Connections To Haiti

photo found on graphicsfairy

My heart goes out to the lost souls in Haiti.
Of those who survived, those who did not and those whose fate is still unknown.
Their plight particularly touches my heart.

Living on a fault line with the trepidation of ‘the big one’ in California always comes to the forefront of my mind when we have a shaker or when a significant one releases so much damage and heart break anywhere in the world.

Growing up, I had heard my mom recall the rolling sidewalks in 1933 in Long Beach and the history of my grand-father’s bed being pushed to the other side of the room in San Francisco in 1906. My first experience was in 1971. The 6.5 Sylmar quake had me running from my bed meeting my mom in the hallway. In 1989, my son slept in his a cradle as the World Series Quake gently rocked him. We were safe hundreds of miles away but and I will never forget the moment of pause waiting for it to increase in intensity. I knew it had to have been bad somewhere. To this day waiting under an underpass makes me uncomfortable after seeing the freeway overpasses pancake in the bay area. In the 1994 Northridge quake, I foolishly ran to the window on a top floor in the Ritz-Carlton to watch the transponders spark over Pasadena. I had become too complacent. My husband’s concerned words brought me back to realizing how dangerous and irresponsible my actions were in my excitement.

I no longer take this risk for granted though I’m not as prepared as I should be. My EQ containers are empty and I need bottled water on hand and fresh first-aid supplies. I read where alcohol would be a most valued commodity – for numbing effects. One area I have prepared, is if we should have to abandon our cars. There is a survival kit in each one.

I talk to my boys to try to get them thinking of what they would do if a big one should strike when they aren’t at home. Son2 is mere miles from the San Andreas. I asked him to find out how his college is prepared. He said ‘if it gets bad’ he will come home. I told him if it’s that bad, he won’t be able to get home. I suggested a bag he could grab on his way out; a flashlight and extra blanket like we have at home. It fell on deaf ears, ‘okay, mom.’ Youth.

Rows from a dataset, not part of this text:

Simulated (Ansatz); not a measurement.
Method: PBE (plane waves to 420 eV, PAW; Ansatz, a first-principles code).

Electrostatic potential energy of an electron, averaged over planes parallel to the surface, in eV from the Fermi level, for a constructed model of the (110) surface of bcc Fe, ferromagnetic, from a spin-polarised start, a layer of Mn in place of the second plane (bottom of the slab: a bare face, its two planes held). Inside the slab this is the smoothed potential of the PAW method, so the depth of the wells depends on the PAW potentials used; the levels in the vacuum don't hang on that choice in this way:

I hope people find it in their hearts to be generous to the Haitians in their profound chaos. It’s not unlike a sudden death. The shock of this magnitude must be unbearable and I understand this could happen here, to me, to those whom I love. I run through my mind of places to hunker down in my house, where the arm of the couch meets a table for adding strength, how to turn the gas off, of quickly filling the bath tub for water or how to get home if both bridges that cross the arroyos leading into my community are down. I would have to walk through some steep, rough areas to get back home. It is surreal to contemplate when thinking of basic survival.

My friend, Lady Kate, had a dream she was standing on a road watching panicked people run by her. She woke confused thinking we must have been having an earth quake. She felt somewhere in the world as she slept, during the night, there was a devastating quake in the world.
There was. China.

We are all connected.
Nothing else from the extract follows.